First off, I believe that Intel has its memory far more "unified". AMD typically has a stricter VRAM/RAM 'tradeoff' setting that does not exist on Intel in the same way to my knowledge. (See how on Strix Halo systems, there is a thing about "allocating" 96 GB to the GPU, which seems to be needed sometimes but prevents the CPU from accessing that memory.)
Secondly, the Panther Lake board has LPDDR5X LPCAMM2 memory at 7467 MT/s, while the AMD boards are stuck with DDR5 SODIMMs at a meagre 5600 MT/s. In other words, the Intel board gets a third more memory bandwidth!
In fact, Intel also had Lunar Lake, which had on-package memory. However, it was still limited to 128-bit dual-channel, so there weren't really many performance benefits; it did however help with power efficiency.
(Except for the caches, which everybody has)
BTW as an AMD fanboy and stockholder, Intel's latest generation of CPUs is quality.
Have you missed all the recent Intel news or something?
They eventually got on the EUV train and were the first customer to receive ASML's current state of the art machine which they call high-NA EUV. Intel's 18A process is the first to use this machine as part of the manufacturing process, Panther Lake uses this process so now they're right back to being SOTA.

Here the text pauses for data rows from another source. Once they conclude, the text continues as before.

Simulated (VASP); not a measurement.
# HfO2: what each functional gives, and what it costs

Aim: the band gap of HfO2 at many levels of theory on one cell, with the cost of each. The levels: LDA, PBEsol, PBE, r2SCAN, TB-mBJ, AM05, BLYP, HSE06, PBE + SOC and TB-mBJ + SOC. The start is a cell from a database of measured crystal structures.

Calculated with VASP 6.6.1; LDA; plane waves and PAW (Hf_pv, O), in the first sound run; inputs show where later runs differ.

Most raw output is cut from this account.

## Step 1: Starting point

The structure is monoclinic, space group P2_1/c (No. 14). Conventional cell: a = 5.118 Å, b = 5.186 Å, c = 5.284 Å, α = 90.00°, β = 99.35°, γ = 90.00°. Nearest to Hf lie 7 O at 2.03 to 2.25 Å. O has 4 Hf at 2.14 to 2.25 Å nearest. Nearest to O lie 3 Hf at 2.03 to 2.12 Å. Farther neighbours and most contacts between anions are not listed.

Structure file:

All the news about them (stock price movements, theories about them going bankrupt, Panther Lake, etc...) for the last 2 years has essentially been people betting on whether or not they can successfully incorporate SOTA ASML machines into their manufacturing.
Now Intel's process node is also SOTA and on par with TSMC 2nm so they should be more or less equivalent and the only differences down to what set of compromises they make in the design of the chips.